Sunday, June 10, 2007

Listen, World! — "Chivalry and Equality"


1922

By Elsie Robinson

And right now we're going to talk about this business of taking off hats in elevators or giving up seats to ladies on the street cars. It is generally conceded that such acts indicate a chivalrous attitude toward the ladies and the Advocates of Chivalry bitterly deplore the hatted head and the seated seat. My opinion is that the Advocates of Chivalry had better take a cold shower and snap out of it.

I too believe in chivalrous attitudes and marks of honor. But the highest mark of honor, to my mind, which a man can give a woman is to treat her as an equal. None of this pedestal stuff. I would feel much more honored if a tired man would ask me to help him carry his bundles than if he should take off his hat in the elevator in which we are rising. There's infinitely more freedom, dignity and true comradeship for me in sharing 50-50 with a man on amusement expenses than in all the knightly jousts that ever kicked up the dust in honor of some fair lady's glove. I would much rather stand while a busy man tells me of his work though he does it with a cigar in his mouth and his coat off than have him honor me by giving me his chair while he inwardly curses at the interruption.

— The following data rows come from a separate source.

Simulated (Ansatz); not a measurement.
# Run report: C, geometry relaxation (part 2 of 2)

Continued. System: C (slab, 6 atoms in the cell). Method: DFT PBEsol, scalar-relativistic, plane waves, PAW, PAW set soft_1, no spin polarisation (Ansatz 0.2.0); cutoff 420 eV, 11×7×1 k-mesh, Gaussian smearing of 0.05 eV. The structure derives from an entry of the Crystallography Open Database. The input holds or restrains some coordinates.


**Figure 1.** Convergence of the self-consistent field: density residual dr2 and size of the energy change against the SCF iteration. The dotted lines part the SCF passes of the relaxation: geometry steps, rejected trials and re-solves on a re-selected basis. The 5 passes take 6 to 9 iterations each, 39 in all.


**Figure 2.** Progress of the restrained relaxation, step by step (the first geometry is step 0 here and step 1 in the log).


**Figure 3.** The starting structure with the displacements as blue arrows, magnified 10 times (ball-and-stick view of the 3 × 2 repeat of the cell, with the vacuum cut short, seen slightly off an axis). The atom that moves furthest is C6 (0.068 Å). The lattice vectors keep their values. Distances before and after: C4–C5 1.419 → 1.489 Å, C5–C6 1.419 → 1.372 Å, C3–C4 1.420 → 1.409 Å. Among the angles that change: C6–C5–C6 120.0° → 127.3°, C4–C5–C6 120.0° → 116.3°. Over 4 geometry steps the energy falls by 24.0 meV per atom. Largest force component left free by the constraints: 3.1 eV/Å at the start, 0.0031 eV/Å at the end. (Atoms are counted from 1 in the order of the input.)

And why, in the name of common sense and fairness, should the average man give his seat to a woman in the street car — provided she be neither old nor infirm? Does a man not grow tired as well as a woman? He does. Doesn't he have back aches and headaches and heartaches and fallen arches just as frequently? He does. Can't the average Young Person to whom he is supposed to give that seat out dance him and outrun him? She can. Can't the average Dowager out eat him and out-window shop him? She can. Then that's that.

What I want are the tokens of Equality. I don't give two hoots for the politeness that's handed out to me because I'm a Woman. But beautiful to me as a sunrise and as full of golden promises are the indifferences and rudenesses which I encounter as a FELLOW WORKER.